Clay—Modeling African Design exhibit

Pliable arts from across the continent

Click arrow at right for other images referenced in the text. 
A jar from the Democratic Republic of the Congo, Kongo culture, 1898 or earlier 

Object courtesy of the Peabody Museum of Archaeology and Ethnology. Photograph courtesy of the Harvard Art Museums ©President and Fellows of Harvard College

Funerary cylinder from the Democratic Republic of the Congo or Angola, Kongo culture, late nineteenth or early twentieth century 

Object courtesy of the Peabody Museum of Archaeology and Ethnology. Photograph courtesy of the Harvard Art Museums ©President and Fellows of Harvard College

Wood container from the Democratic Republic of the Congo, Kuba culture, 1917 or earlier

Object courtesy of the Peabody Museum of Archaeology and Ethnology. Photograph courtesy of the Harvard Art Museums ©President and Fellows of Harvard College

Aljana Moons 3 by Alexis Peskine, shot in Senegal, 2015 

Object courtesy of the Peabody Museum of Archaeology and Ethnology. Photograph courtesy of the Harvard Art Museums ©President and Fellows of Harvard College

Clay artworks are as varied as the populations of the world: “There are dozens of different typologies of clay,” says Clowes professor of fine arts Suzanne Blier, corresponding to different colors and textures found throughout the earth’s river banks. Viewers can admire the material’s surprising versatility on a single continent at the Harvard Art Museums’ exhibition “Clay—Modeling African Design” (through November 2021), curated by Blier, who is also professor of African and African American studies, and Jessica Levin Martinez, research curator of African art initiatives.

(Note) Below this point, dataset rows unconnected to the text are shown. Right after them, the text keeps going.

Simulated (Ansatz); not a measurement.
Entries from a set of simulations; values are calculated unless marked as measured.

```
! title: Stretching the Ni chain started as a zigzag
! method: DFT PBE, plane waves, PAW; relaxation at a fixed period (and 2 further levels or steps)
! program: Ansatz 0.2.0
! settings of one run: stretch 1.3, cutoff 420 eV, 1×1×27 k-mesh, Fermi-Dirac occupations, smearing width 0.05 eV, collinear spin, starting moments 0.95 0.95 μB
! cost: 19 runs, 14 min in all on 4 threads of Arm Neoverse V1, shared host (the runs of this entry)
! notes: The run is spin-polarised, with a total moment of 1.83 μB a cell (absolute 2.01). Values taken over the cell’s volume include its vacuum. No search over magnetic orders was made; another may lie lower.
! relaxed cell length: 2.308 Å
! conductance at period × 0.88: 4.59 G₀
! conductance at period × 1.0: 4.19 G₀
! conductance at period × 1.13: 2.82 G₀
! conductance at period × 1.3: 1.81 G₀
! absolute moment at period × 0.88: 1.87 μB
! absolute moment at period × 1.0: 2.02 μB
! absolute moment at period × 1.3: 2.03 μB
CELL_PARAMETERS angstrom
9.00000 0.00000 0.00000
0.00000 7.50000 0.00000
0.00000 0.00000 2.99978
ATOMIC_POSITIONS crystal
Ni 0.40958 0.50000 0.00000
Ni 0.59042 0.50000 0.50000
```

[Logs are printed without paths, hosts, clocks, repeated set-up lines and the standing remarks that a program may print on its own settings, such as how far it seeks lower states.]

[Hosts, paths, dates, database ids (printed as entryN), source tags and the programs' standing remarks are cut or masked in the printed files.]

The Nile and Congo rivers define two major regions for ceramics. A sturdy, globular jug from the nineteenth century (above), created by skilled artisans (probably women) from the Kongo culture, would not appear out of place in a museum of modern art: its seemingly improvised watery patterns, in earthy blue, brown, and white, “evoke the Congo River itself and the way it engages different features of the landscape,” an exhibit label reads. Clay also provides a canvas for more tightly focused designs. A hollow cylinder divided into three bands—the top and bottom incised with feline-like creatures representing aristocracy, the center with a checkered, geometric pattern—was probably used in funerary rituals. The longevity of ceramics may have made them practical markers for burial sites, explains Blier, and because clay comes from the ground, where the dead are buried, it is also linked to concepts about the body, ancestral spirits, and the divine. In ancient Egypt, tiny ceramic figurines made of bright blue faience were buried with the dead, to do their chores in the afterlife.

Most of the objects displayed—pottery, masks, jewelry, an acoustic instrument—involve clay elements, but the exhibit also invites viewers to explore the pliability of other materials. An eye-catching photograph by contemporary artist Alexis Peskine, one of the few pieces not borrowed from the Peabody Museum of Archaeology and Ethnology, shows two figures on a Senegalese beach wearing tin cans, rice bags, and plastic bottles refashioned into space-age suits. A part of the Afrofuturist movement, it combines pan-African themes with modernity, technology, and self-determination—the ability to mold a new future.

The exhibit, and Blier’s recent research, are bound up with larger historical questions. Why consider Africa as a unified whole? One reason, she explains, is that the division of the continent into regions—North Africa as connected to the European sphere, and sub-Saharan Africa on the periphery—is a relic of colonialism. “The Sahara really did not exist as a wall between northern and southern cultures,” she says. An exhibit piece makes that point: a raffia palm textile from the Kuba culture in present-day Congo, adorned with geometric patterns of mind-bending complexity. (A wooden box in a similar style, shown above, sits below it.) Such textiles were collected early in Europe; they were considered luxury fabrics, like velours, and used in nativity scenes and elsewhere, Blier says. “These have been highly valued for a long time.”